Client Alert | 4 min read | 10.30.20

In a landmark decision set to become the leading authority on the governing law of arbitration agreements, the U.K. Supreme Court recently handed down judgment in Enka Insaat Ve Sanayi AS v OOO Insurance Company Chubb [2020] UKSC 38. The judgment brings some much-needed certainty on how English courts will determine the law applicable to arbitration agreements in future cases. 

The Issue Before the Court

The applicable law of an arbitration agreement can have very important practical consequences for the parties, such as whether a non-signatory can be a party to the arbitration, whether pre-contractual negotiations are admissible evidence, whether tort claims are within the scope of the arbitration agreement, and even whether the arbitration agreement is valid at all.

Nevertheless, it is rare for such applicable law to be expressly set out in the parties’ contract. Consequently, English courts – up to the level of the Court of Appeal – had been called upon a number of times to decide which law applied. Regrettably, their reasoning and decisions were far from consistent. In summary, two different approaches had emerged, as follows:

  1. The “main contract” approach: presuming that the parties intended the same system of law to govern their arbitration agreement as would govern their main contract.
  2. The “seat” approach: presuming that the parties intended their arbitration agreement to be governed by the law of the seat that they chose for the arbitration.

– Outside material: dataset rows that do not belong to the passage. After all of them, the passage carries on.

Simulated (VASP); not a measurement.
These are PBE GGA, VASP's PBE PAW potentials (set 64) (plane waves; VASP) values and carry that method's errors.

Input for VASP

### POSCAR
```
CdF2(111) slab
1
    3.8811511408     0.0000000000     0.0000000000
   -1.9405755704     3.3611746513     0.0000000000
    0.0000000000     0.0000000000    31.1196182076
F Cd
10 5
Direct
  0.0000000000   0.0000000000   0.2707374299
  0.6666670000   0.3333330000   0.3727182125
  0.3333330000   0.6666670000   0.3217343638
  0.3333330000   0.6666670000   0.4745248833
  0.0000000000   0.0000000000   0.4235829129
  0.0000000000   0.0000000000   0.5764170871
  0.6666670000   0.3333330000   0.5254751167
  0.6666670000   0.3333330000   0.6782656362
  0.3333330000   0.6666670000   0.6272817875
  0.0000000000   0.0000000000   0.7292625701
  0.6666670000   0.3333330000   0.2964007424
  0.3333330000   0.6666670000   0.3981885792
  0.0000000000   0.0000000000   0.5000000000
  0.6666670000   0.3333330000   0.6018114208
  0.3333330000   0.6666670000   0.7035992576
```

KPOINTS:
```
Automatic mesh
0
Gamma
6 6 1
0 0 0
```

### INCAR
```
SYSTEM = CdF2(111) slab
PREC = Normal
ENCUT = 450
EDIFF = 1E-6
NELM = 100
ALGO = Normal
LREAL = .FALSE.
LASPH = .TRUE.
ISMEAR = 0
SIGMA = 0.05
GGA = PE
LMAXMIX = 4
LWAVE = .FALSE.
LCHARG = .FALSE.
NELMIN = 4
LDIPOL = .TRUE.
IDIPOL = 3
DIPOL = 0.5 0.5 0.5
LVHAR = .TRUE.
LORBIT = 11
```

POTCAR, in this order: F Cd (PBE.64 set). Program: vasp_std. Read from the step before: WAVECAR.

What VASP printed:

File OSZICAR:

It was therefore hard to predict what approach the English courts might take in a given case. Thankfully, the Supreme Court decision has now provided some real clarity on this issue (despite a 3:2 divide between the Justices), as discussed below. 

The Majority Judgment

The majority (Lords Hamblen, Leggatt and Kerr) began by explaining that, because the Rome I Regulation (on the law applicable to contractual obligations) expressly excludes arbitration agreements from its scope, the question must be answered by applying common law rules. Applying those rules, they set out the following approach to determining the law governing arbitration agreements.

I. The law chosen by the parties for their main contract

The court must first ascertain, through ordinary principles of contractual interpretation, whether the parties have chosen a system of law to govern their main contract. If they have made such a choice – whether expressly or impliedly – then this system of law will also apply to their arbitration agreement, unless there exists a “good reason to the contrary.”

The majority gave two examples of what might constitute a good reason to the contrary – namely: (i) there is a real risk that the parties’ arbitration agreement would be invalid according to the law of the main contract; and (ii) there is a provision in the law of the seat indicating that, where the parties have chosen that seat, the arbitration agreement will be governed by that law.

II. The law most closely connected with the arbitration agreement

If the parties have not chosen a system of law to govern their main contract, their arbitration agreement will be governed by “the law with which the arbitration agreement is most closely connected.” This will, as a general rule, be the law of the seat of the arbitration. Ultimately, therefore, the majority favoured the “seat” approach. 

The Dissenting Judgments

Lords Burrows and Sales each gave dissenting judgments. They agreed with the majority that, where the parties have (expressly or impliedly) chosen the governing law for their main contract, that law should also apply to their arbitration agreement. But, where the parties have made no such choice, they preferred the “main contract” approach: the court should determine the governing law of the main contract under Rome I, and presume that the parties intended the same law to govern their arbitration agreement.

Practical Tips

As was the case before this judgment, the best approach is for parties to consider the law that they wish to apply to their arbitration agreement, and clearly state their choice in the arbitration clause of their contract, for example as follows: “This arbitration agreement is to be governed by and construed by the laws of [country].” This should provide them with certainty as to which law will govern their arbitration.

If this is not possible (and indeed in any event), parties should clearly express the system of law that they have chosen to govern their main contract, with the knowledge that – following this judgment – this law will also apply to their arbitration agreement, other than in exceptional circumstances.

If the parties make no express choice of law for either their main contract or arbitration agreement, there may be uncertainty as to which law will apply to the latter, depending on whether or not the court can imply a choice of law for the main contract. If it can, then this law will likely govern the arbitration agreement; but if it cannot, the law of the seat of the arbitration is likely to apply. Given the scope for different opinions on when an implied choice of law has been made (as is evident from the divergent views of the majority and minority in this case), this is a situation that parties should seek to avoid.